That's a damned interesting statistic. Here is a map of the forests there:

"As of 2009, Australia has approximately 147 million hectares of native forest, which represents about 19% of Australia's land area."

So under 20% of the land area is able to absorb more than double the emissions of the continent? VERY interesting.

[–] 6 pts (edited )

Keep in mind that the treasured view of forests as "carbon sinks" is inherently flawed. Yes, growing trees sequester carbon. But eventually they will age and die and release that carbon via decomposition or rapidly in a wildfire. You know what actually locks carbon up in near perpetuity (not that sequestering carbon is even remotely important)? Harvesting timber and turning that forest into stabilized timber products. Bonus points that tree farmers replant after harvest and that young trees sequester carbon much more quickly than muh old growth.

[–] 1 pt

It also ignores the fact that any absorptive capacity of the forest was already employed in the carbon cycle not counting human emissions. It's a bit like being trapped in an airtight barn with 50 horses and some plants and thinking, "those plants make enough oxygen for two people so I'll be fine."

[–] 0 pt

you are trying to speak logic to the illogical

[–] 1 pt

There is no thought or logic required, have faith. Just repent your sins as a co2 producer and give your money to al gore.

[–] 0 pt

Old growth are fucking cool they should be spared for that reason alone. Forestry has enough land to do thier shit knock down a shitty mctownhouse development and grow there if you want more wood.

[–] 0 pt (edited )

You misunderstand. I was writing sarcastically from the view of an envirocultist who thinks every big tree is "old growth". The USFS has a hard cap on harvestable DBH and it has absolutely nothing to do with virgin old growth, second growth, or tree age or health. I obviously don't advocate for wholesale clearcutting of all forests. That's insane.

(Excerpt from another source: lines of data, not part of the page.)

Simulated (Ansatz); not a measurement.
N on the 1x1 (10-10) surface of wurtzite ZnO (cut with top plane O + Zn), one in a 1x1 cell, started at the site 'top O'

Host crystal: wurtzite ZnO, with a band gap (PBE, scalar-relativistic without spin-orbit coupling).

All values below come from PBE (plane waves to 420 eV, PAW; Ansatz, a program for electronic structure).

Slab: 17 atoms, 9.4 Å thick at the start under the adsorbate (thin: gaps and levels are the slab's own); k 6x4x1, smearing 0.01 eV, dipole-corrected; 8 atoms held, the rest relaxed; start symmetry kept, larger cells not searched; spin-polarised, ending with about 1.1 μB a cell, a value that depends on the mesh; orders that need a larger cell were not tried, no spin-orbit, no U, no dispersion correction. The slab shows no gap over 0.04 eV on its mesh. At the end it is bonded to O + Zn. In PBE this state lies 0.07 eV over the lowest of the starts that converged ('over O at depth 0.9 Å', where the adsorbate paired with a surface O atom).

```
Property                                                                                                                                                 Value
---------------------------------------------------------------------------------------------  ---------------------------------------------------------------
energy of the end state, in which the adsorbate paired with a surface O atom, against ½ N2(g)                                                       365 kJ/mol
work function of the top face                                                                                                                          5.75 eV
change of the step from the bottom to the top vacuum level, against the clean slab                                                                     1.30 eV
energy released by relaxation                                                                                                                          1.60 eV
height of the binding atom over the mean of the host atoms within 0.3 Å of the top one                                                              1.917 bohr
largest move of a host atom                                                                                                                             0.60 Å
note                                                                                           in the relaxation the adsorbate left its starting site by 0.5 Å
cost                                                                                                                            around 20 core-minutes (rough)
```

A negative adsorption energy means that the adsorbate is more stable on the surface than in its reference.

With that said, the true old growth is dying. A combination of refusal to thin old growth out and very aggressive fire suppression has produced decadent stands of huge timber that are worthless at a mill, releasing all their carbon at an accelerated rate, and as dead fuel accumulates are at an ever increasing risk of soil-sterilizing stand-replacement fires. Forests need management or they need to burn naturally and the enviros reeee about either option They've done such a good job of it that no forestry school even knows how to teach the management of old growth forests anymore. On top of that environmental researchers tend to exclude the carbon sequestered by reforestation when they talk about the carbon footprint of forest management.